Elliot: Deflated universe


So I see the NFL, in all its wisdom, has decided to give graduating seniors a graduation present in the form of suspending New England QB Tom Brady for four games.

This is the league assuming, of course, that most graduating seniors are not New England Patriot fans and also despise Tom Brady because he’s movie-star good looking (as a girl I know put it), has oodles and boodles of money, and is married to a super model who makes more boodles and oodles than he does. And so Deflategate finally runs out of air. More probably than not. Or whatever.

The affair about under-inflated footballs seized the national attention in January because, well, the Ebola scare had run out of air. And it had to be called a “gate,” because each and every semi-scandalous something or other since Watergate must be a “gate.” One of these days, a gate-manufacturing company will, in trying to cut costs, produce a line of malfunctioning gates that slap little kids on their backs, spilling them onto the sidewalks, and that scandal will be known as Gategate.
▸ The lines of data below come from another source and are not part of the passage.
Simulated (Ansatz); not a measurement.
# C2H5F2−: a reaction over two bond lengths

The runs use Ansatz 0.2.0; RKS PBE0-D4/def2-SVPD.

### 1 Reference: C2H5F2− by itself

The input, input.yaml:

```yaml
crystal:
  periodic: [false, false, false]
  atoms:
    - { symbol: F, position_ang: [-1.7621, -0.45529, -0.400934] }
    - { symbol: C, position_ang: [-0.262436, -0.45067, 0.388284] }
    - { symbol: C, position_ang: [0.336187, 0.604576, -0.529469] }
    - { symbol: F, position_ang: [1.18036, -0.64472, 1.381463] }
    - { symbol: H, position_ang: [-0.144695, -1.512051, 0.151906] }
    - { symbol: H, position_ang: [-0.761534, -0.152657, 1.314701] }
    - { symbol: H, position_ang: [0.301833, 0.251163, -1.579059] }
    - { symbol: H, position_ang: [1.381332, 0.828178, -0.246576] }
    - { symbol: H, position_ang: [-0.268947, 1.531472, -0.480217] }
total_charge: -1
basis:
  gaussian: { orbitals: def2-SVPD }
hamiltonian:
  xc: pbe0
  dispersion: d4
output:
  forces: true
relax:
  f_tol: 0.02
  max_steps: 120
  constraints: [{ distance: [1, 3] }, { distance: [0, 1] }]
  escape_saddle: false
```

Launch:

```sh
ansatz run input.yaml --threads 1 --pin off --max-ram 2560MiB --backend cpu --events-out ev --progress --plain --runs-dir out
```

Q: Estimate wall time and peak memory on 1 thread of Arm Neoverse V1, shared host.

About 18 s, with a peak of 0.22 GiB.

The scandal came about because the Patriots were allegedly using deflated footballs (no junior-high jokes, please) in the AFC Championship game against the Indianapolis Colts, back in January, when there was winter and we weren’t much thinking about global climate change. Apparently, deflated footballs are as bad as using steroids.

(I didn’t think anything was as bad as using steroids except beheading journalists and proposing Obamacare.) Anyway, many years later — OK, only 100 days or so — the Wells Report came and condemned the Patriots, and Brady, for using deflated footballs. Sort of, anyway. The report kept using the phrase “more probable than not” about the Patriots’ actions, which is more or less lawyer-speak for “maybe.” And the report said Brady was “generally aware” of what was going on.

Yeah, I know: “generally aware.” I’m “generally aware” of calculus, but that doesn’t mean that I commit calculus.

Although I’m “generally aware” that some people devoutly believe calculus should be committed.

The report ignored the fact that the two pressure gauges used to test the footballs came up with such different results, that the Colts were also using under-inflated footballs (Should Colt QB Andrew Luck also be suspended? Or was he not “generally aware”?), or that the Moon was in Virgo at the time, so the air pressure on Earth dropped precipitously.

OK, that last bit about Moon/Virgo I made up. But that’s about the level of science the Wells Report used. That report has more holes in it than the Titanic.  As if we weren’t already having enough fun, along trots the Jade Helm 15 conspiracy theory, which apparently deeply concerns Sen. Ted Cruz, R-Texas. (Actually, having “Ted Cruz” and “conspiracy theory” in the same sentence is already having enough fun.)

What? You’ve never heard of Jade Helm 15? What rock from the Sun do you live under? Jade Helm 15 is a military conspiracy to take over the Southwest. 

Yeah, I know; Deflategate was much more fun. Me, I’m still waiting for Gategate. I’m hoping Bill Gates is behind it somehow.